A serviceable mind is clear seeing.

We concentrate our mind and settle our mind in zazen.  We do this not to get somewhere, a certain state, but to avail ourselves of the most useful and serviceable mind possible in order to live our lives and help others.  I’ve had a deeper understanding of this recently. 

It was very hard for me to let go of the idea that I was going somewhere in zazen.  I was very attached to special states:
1.    Rapture and energetic bliss states
2.    Luminousity
3.    Profound silence
These are but by-products of concentration.  They are very inspiring, but also, simply, part of the landscape that flows past us as we sit.  But they are not “it”.  What does the Sandokai say, “Merging with emptiness is still not enlightenment”.  Just as we don’t cling to anything, we let go too of these special states. What emerges, then, is a pliant and fluid mind that receives everything, beyond our speculations of good or bad, right or wrong, special or ordinary.  We receive and manifest our life in simplicity.  Some of the Tibetan teachers say,  “It's so easy and simple, you just can’t believe it.”   In this simplicity, the special states can come back to us as a continuous sense of awe.  But this awe is grounded in our actual karmic lives as human beings.

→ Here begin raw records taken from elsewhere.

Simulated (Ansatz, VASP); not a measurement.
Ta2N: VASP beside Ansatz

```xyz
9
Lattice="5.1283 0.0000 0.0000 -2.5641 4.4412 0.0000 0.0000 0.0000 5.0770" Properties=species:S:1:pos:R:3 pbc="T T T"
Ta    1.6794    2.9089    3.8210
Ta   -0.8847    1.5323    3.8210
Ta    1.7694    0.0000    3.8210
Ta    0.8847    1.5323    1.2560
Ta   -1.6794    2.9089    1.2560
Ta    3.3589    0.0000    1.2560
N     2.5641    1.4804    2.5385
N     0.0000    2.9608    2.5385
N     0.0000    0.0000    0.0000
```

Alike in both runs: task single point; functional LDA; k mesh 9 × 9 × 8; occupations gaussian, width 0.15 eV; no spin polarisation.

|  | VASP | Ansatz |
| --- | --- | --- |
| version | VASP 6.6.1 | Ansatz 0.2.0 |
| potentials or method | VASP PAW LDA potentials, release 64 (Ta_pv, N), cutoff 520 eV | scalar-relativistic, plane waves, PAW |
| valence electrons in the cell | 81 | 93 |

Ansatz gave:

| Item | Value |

What are we doing when we concentrate, then?  It is clearing up our minds so that our non-reactive awareness is strong, still, and open.  So much so, that we can actually experience the present moment “as it is” in its full vitality without commentary.  “As it is”, means, to be completely one with the particulars of the passing landscape as they arise.  And because our minds are concentrated, we can fully, clearly see the present arising.  Ironically, as we see it, it is also gone.

Katagiri Roshi writes of zazen: “To live our lives fully from moment to moment, we must learn to settle into the vast openness of the sky.  This is zazen.  We see both sides of every experience – enlightenment and delusion.  Real zazen is when our bodies and minds are completely balanced.  Just try to be right in the middle of the world.”

Here is a poem by Ryokan, the 18th century Zen priest/poet that illustrates how the sacred becomes ordinary, the life of our 24 hours, with my commentary in parentheses.

Carrying firewood on my shoulder
(This is exactly our daily life, the task in front of us to do, the mundane details and chores of life itself)
I walk in the green mountains along bumpy roads
(Our journey in life has many vicissitudes, up and down, success and failure, bumpy, indeed!)
I stop to rest under a tall pine;
(ah, the sacred pause.  The surrender of our false sense of control that brings relaxation)
Sitting quietly, I listen to the spring song of the birds.
(This is clear seeing and hearing.  Permeating seeing and hearing and manifesting as nirvana.)